After a close-run contest that sparked controversy over which candidate Melvyn Bragg was backing, Simon Armitage – a Portsmouth Polytechnic graduate and former probation officer – has been elected professor of poetry at the University of Oxford. He pipped 80-year-old Nigerian playwright Wole Soyinka – Lord Bragg’s original preference before he switched to Armitage – and American A. E. Stallings to the post, The Guardian reported on 20 June. Armitage told the newspaper that he was “delighted and very excited and suitably daunted as well”. “It’s been such a long process,” he said. “In the time it’s taken, we’ve had a general election, Sepp Blatter has come and gone and come again, and we’ve nearly got a new leader of the Labour Party.”

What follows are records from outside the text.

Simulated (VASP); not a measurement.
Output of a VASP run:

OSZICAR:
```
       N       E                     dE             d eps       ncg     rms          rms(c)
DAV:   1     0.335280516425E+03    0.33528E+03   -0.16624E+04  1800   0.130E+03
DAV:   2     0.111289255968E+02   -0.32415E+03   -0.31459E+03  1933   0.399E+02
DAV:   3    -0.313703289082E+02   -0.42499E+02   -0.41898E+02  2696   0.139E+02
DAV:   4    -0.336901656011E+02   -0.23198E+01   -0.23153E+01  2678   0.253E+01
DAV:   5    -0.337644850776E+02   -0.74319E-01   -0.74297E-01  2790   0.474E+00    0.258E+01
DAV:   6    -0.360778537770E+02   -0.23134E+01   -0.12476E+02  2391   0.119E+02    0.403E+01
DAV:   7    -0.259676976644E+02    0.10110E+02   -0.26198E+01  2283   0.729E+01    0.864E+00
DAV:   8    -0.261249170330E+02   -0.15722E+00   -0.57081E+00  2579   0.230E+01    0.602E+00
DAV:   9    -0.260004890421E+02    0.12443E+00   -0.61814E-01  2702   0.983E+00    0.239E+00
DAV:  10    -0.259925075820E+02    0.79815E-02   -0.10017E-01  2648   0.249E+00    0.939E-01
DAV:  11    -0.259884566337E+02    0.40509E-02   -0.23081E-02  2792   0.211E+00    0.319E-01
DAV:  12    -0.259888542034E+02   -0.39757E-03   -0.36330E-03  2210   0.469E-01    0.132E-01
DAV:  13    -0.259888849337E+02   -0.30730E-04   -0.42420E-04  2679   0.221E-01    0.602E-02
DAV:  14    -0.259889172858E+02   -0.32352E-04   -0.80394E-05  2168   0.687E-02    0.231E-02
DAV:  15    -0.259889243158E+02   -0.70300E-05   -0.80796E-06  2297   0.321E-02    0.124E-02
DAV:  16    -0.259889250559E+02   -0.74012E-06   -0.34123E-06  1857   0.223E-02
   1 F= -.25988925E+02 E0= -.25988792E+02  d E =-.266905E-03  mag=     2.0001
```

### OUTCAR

Research collaboration between Imperial College London and China’s aerospace sector “is under scrutiny as US authorities investigate links between Beijing’s top military aircraft manufacturer and Iran’s ballistic missile programme”, the Financial Times reported on 23 June. The Beijing Aeronautical Manufacturing Technology Research Institute (Bamtri) was added to a US watch list last year because of alleged dealings with companies owned by Li Fangwei, a Chinese national wanted by the US for selling missile technology to Tehran, the newspaper said. Imperial was among “a number of Western organisations and companies that have signed research agreements” with Bamtri and its state-run parent, the FT added. Knowledge transfer is a good thing – but a transfer to Iran’s missile programme would probably be unwise. Imperial said that the collaboration “supports fundamental, non-classified research…which could help develop lighter, safer and more efficient commercial aircraft”.
Lord Mandelson, the former business secretary, has failed in his bid to become chancellor of the University of Manchester, “losing out to a poet from Wigan despite a concerted lobbying campaign for the former Labour minister”. Lemn Sissay, “a poet, broadcaster and playwright who grew up in care”, topped the ballot of university alumni, reported The Guardian on 23 June. Lord Mandelson’s position in the Manchester poll matched the title of his autobiography, The Third Man – he finished last, behind Mr Sissay and the conductor Sir Mark Elder. The peer is likely to be “offered another lofty position at the university as a consolation prize – most likely honorary chair”, The Guardian said. That would be a fitting show of gratitude to Lord Mandelson, who, after all, did bestow the Browne Review on higher education.
Having dropped its “Metropolitan” tag last year, Leeds Beckett University might have wondered if its new identity could help propel it up the league tables. Its number one ranking in the University Sex League is surely not what it had in mind, having unexpectedly ascended 22 places in this year’s standings. The sector’s trashiest league table – published by online magazine Hexjam on 18 June – claims that students at Leeds Beckett have 8.45 sexual partners on average, just ahead of Southampton Solent University and the London School of Economics. One might question the honesty of the 6,000 students surveyed: the same poll found that theology students are among the most promiscuous on campus.